FORZA HORIZON 4

Playground Games / 2016 – 2021

On Forza Horizon 4, I worked with Playground Games’ UI Art team, collaborating on the UI Style and UX for the project. I also steered the concept and implementation of UI & UX for live content post release on Forza Horizon 4, adapting to working on a game which operated as a service and ensuring new features shipped at high quality. In particular my 3 biggest contributions to the game where the Festival Playlist, Super7, and Horizon Backstage.

Festival Playlist

The Festival Playlist was designed to be the driving force for players during the game’s live service: a constantly revolving series of events and challenges, updated weekly, to bring players back for new rewards and gameplay. Two things were incredibly important for this feature: showcasing a wealth of content, and offering a deep feeling of satisfaction upon completion. One of the areas I had contributed to the most on the Forza Horizon franchise was establishing a unique, consistent voice for in-game imagery within our UI (and eventually in social media assets for the game), and we leveraged this here to communicate core information via images. With a single, well composited image, we could show off:

  1. The reward players will win
  2. The type of vehicle players will be expected to use for the challenge
  3. The weather conditions the event takes place in
  4. Specific gameplay the player may be required to engage in

We often balanced many aspects of a given Festival Playlist challenge this way, and the confidence that the Game Design team had in my skills meant we could often us “a good image” to reduce the amount of information required on the tiles for this feature. Even still, the brief for the Festival Playlist called for a large quantity of core details per challenge, which we iterated on to build the eventual shipped feature. The Live Service nature of Forza Horizon 4 meant that we could also gauge player sentiment for the feature, and improve over time, and into future games. In that regard, Forza Horizon 4’s Festival Playlist was a strong foundation for the franchise to build upon, and it’s success became clear when players returned week after week to complete new Playlist challenges.

Super 7

The Horizon Super7 was considered the last “major” feature for Forza Horizon 4 – comparable to an full DLC expansion. The core idea was to leverage UGC content, and random gameplay mechanics, to create an endlessly replayable game mode where drivers bet on their skills to complete 7 player created challenges. I was responsible for the full visual presentation of the feature: including graphic design for the feature branding, UI design, and images used to market the feature.

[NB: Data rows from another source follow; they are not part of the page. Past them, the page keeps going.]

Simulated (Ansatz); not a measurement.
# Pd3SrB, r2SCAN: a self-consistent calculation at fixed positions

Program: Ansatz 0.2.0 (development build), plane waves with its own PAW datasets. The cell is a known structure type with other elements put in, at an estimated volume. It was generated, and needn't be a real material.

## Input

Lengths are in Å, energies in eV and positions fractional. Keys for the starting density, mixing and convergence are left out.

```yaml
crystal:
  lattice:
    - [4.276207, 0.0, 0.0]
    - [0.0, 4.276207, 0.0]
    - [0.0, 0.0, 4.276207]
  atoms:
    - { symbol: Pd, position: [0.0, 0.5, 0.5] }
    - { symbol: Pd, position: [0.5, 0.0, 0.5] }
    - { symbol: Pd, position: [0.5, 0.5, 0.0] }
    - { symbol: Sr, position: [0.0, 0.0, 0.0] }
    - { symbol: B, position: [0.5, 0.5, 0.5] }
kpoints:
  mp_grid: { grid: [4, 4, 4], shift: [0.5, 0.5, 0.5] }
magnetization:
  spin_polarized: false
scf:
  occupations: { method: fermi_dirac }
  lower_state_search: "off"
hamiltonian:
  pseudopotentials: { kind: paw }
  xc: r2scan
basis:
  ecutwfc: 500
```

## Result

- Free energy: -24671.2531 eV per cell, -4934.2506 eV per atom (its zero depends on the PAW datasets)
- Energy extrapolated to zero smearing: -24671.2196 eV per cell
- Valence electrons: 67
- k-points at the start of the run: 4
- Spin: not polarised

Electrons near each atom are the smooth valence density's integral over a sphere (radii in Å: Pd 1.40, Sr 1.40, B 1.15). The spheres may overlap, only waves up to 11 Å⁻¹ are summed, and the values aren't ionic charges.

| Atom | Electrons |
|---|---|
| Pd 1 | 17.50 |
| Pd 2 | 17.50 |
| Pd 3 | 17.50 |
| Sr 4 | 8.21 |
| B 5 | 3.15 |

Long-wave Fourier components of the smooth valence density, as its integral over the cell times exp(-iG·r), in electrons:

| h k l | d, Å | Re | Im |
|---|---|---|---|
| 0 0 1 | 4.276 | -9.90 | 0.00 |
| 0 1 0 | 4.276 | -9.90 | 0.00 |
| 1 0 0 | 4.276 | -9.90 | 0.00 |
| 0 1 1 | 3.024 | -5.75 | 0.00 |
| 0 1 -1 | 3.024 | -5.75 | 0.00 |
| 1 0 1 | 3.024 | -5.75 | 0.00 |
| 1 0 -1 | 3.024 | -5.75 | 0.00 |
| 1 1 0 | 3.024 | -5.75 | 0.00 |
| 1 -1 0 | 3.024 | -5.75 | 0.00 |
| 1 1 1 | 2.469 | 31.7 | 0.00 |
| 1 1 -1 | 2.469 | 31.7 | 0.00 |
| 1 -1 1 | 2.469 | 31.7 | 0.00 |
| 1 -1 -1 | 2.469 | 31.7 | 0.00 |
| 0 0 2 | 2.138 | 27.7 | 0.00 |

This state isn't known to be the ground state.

My core inspiration for the visual style of this feature were playing cards. The Horizon series always leans into the use of physical, printed media to inform it’s UI (from Forza Horizon 1’s Event Tickets and Wristbands, to the use of Event Posters in the later games, the theme park style Mexico map from Forza Horizon 5’s campaign, and even treasure maps and photos from the Fortune Island expansion in Forza Horizon 4), so playing cards was a natural extension to this that felt at home. I spent a lot of time looking at playing cards, and cards used in other popular board games such as Monopoly and Uno to get a feel for the graphic design elements used in this medium, including spacing, font size and materials. This helped me create a visual that felt wholly unique within the game.

For the wider feature brand, this was heavily informed and inspired by social media and sharing platforms like Twitch, Youtube and Tiktok. TikTok especially was a huge inspiration for the feature’s small form logo and colour palette. The feature logo was designed to not only be a striking visual identifier alone, but also to offer a unique shape that stood out in the game’s many UI areas. As with many features in Forza Horizon, The Super7 had a physical start location on the game’s map, so the logo had to have a unique shape to stand proud in the existing map icon language.

Horizon Backstage

The final feature I worked on for Forza Horizon 4 was the Horizon Backstage. By the time the Horizon Backstage first appeared, the game had been live for 2 and a half years, and many of the game’s rarest cars were nearly impossible to earn. Backstage gave players a chance to win “Backstage Passes” – which plugged into the game’s existing challenge system as a reward – to be spent on these rare vehicles.

My role on the feature was to design the feature branding, the store UI, and the “voting” UI: a weekly player vote screen where the community would collectively decide which rare car should be added to the Backstage store next. Designing the branding for the Horizon Backstage presented a problem. Forza Horizon’s general UI language reserves rare metals such as Bronze, Silver and Gold for gauging your completion of events, but the Backstage feature required a feeling of precious exclusivity that Gold tends to signify. After some extensive research into luxury brands such as Gucci, Prada, Louis Vitton and Cartier, I tried an alternate approach.

Alluding to rare gems, and an additional level of quality on top of metals such as Gold or Platinum, I opted for the use of iridescent materials within the feature branding. Topping this all off was a tactile, quietly confident repeating square pattern, building on and expanding the Horizon Festival logo. The festival logo, originally designed by Principal UI Artist Richard Evans, was already elegant and bold in it’s presentation, making it a great foundation for the direction the Backstage brand required. By adding a simple ground to the logo, and a dazzling iridescent sheen, we were able to take the Horizon Festival, and create a sub-brand which felt special for long time playters, and oozed exclusivity.